Abby Geni: I’m a Midwestern girl, born and raised. I grew up a stone’s throw from Lake Michigan, and now I live less than a mile from my childhood home. The Midwest is my heart.

MV: At Midwestern Gothic, we’re very concerned with the influence of setting. How does the island setting of your debut novel, The Lightkeepers, shape the story?

AG: The setting is vital to The Lightkeepers. The book takes place on the Farallon Islands, which are a real chain of tiny islets off the coast of California. The archipelago is a nexus of marine life – whales, sharks, seabirds, octopuses – and an incredibly dangerous place for humans. I fictionalized the place a little bit, but mostly I stayed true to the details, which are more fascinating than anything I could imagine. For instance, there’s no pier on the Farallon Islands; the sea is too wild. People have to be transported to shore by crane. The stony ground is eighty million years old and falling apart, so it’s easy to lose your footing, fall, and hurt yourself. There’s near-constant fog and rain. There are malevolent gulls and lurking great white sharks. The islands are also the most rodent-dense location in the world, overrun by mice. In short, the setting of The Lightkeepers is essential to the menace and wildness of the story.

MV: The last time we interviewed you, it was for your debut short story collection, The Last Animal. How has your writing changed since then?

AG: I think I’ve always been a novelist at heart. When I was younger, I felt that I was practicing my craft, writing shorter pieces as I waited to become a stronger writer, to get older and wiser as a human being, searching for a story that was big and strange and potent enough to span an entire book. In The Last Animal, I organized the stories around a central theme – the relationship between humans and nature – to connect them to one another. Even then, I was thinking about how to structure a whole book, rather than individual pieces: how the stories played off one another, how together they told a greater story than themselves. Now that I’ve begun writing novels, I can’t imagine going back to short stories. I’m a marathoner, not a sprinter.

MV: In many ways, The Lightkeepers seems similar to traditional mystery novels. How does this structure work with the theme of how humans interact with nature?

AG: The joy of a good mystery comes from the human tendency to see patterns everywhere. A mystery, when it’s done right, is an irresistible puzzle box. You collect the clues, identify and discard meaningless information, make sense of all the disparate shards, and try to put them together into a whole. You want the solution, but you also want the process itself, the wonderful untangling.

Human beings look for patterns in everything. We see faces in tree bark and shapes in clouds and images in constellations. Nature is inherently chaotic in a way that’s hard for the human mind to deal with. Nature is both scary and wondrous to us in part because it’s so disorderly – no straight lines, no grids, no rules, no logic. It’s all sprawl and growth and tumble.

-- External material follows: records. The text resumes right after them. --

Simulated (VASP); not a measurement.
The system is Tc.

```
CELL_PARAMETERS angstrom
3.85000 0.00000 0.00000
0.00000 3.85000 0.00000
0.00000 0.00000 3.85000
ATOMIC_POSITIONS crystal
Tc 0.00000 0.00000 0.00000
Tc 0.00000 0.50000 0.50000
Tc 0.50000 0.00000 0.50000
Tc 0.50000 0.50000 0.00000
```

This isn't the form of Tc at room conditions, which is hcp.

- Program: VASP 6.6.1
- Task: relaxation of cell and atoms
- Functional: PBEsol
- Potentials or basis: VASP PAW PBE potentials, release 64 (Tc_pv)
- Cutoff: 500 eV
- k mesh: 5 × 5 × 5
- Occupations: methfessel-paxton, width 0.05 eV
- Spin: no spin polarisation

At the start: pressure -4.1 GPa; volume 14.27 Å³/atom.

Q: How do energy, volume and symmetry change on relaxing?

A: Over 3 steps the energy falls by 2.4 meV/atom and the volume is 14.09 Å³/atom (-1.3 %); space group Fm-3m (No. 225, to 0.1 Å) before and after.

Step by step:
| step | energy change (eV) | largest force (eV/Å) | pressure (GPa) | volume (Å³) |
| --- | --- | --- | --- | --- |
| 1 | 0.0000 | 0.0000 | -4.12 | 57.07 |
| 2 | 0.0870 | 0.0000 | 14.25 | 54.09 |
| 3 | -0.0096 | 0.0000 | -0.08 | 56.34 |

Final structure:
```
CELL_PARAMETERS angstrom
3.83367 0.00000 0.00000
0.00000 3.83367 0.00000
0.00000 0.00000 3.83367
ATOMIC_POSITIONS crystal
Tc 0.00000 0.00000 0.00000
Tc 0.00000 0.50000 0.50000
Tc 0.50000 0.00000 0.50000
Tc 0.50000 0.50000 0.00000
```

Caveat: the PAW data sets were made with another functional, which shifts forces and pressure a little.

In The Lightkeepers, I was interested in what a traditional mystery plot would look like in a wild, chaotic setting. Miranda, the main character, is trying to put the pieces together – a suspicious death, a limited set of suspects, a plethora of motives – but she’s stymied by the danger and disorder of the Farallon Islands, the crumbling stone and wild sea and bloodthirsty gulls. Is she seeing patterns that aren’t there? Is she trying to impose a human story on a wild, un-storied place?

MV: What do you read in between your writing projects?

AG: While I’m writing, I find it hard to read fiction, since I’m creating fiction and I don’t want another author’s mind and story getting knotted up with mine. So I read a lot of nonfiction and genre fiction while I’m actively creating a new book. In between projects, I read all the fiction I can get my hands on. My recent favorites have been The Houseguest by Kim Brooks, The Nobodies Album by Carolyn Pankhurst, and Stories for Wartime by Rebecca Makkai.

MV: The main character in The Lightkeepers is named Miranda and she’s stuck on an island. This and other aspects of the novel, like her relationship with Galen, are very reminiscent of Shakespeare’s The Tempest. Which thematic aspects of of the play were you trying to recall?

AG: I’ve always loved The Tempest, so I’m delighted whenever readers find echoes between it and The Lightkeepers. To my mind, Galen is definitely reminiscent of Prospero, an omniscient, all-powerful deity with a host of magical creatures under his thrall. There’s also the character of Caliban, the fish-monster who lurks around the edges of the play. It’s suggested in The Tempest that Caliban has assaulted Miranda sometime in the past, which is why he’s fallen out of favor with Prospero when the play begins. I remember reading Shakespeare’s The Tempest and being curious about Miranda’s thought processes and mental architecture. In the play, she’s so wide-eyed, so oddly innocent, yet she’s been through terrible things and lived an extraordinary life. Many aspects of her character were in my mind as I was writing The Lightkeepers.

MV: How do you approach writing a novel differently from writing a collection of stories?

AG: A mentor of mine, Dan Chaon, once told me that the vast proportion of novels in the world could have been written as short stories, and that if you have the possibility of writing a short story instead of a novel, then it’s your responsibility to do that.

When I wrote The Last Animal, people would often tell me that they thought certain stories from the collection could have been made into novels. But I knew that wasn’t true, because the stories weren’t big enough. Short stories are all beginning and end. Novels are mostly middle. Writing a novel is about finding a story with enough middle to span a whole book.

MV: What’s next for you?

AG: I’ve been working on a new novel, and I’m about to embark on a major revision with my wonderful editor, Dan Smetanka. I love the editing process, so I couldn’t be happier. The book is called Zoomania, and it should be out in the spring of 2018.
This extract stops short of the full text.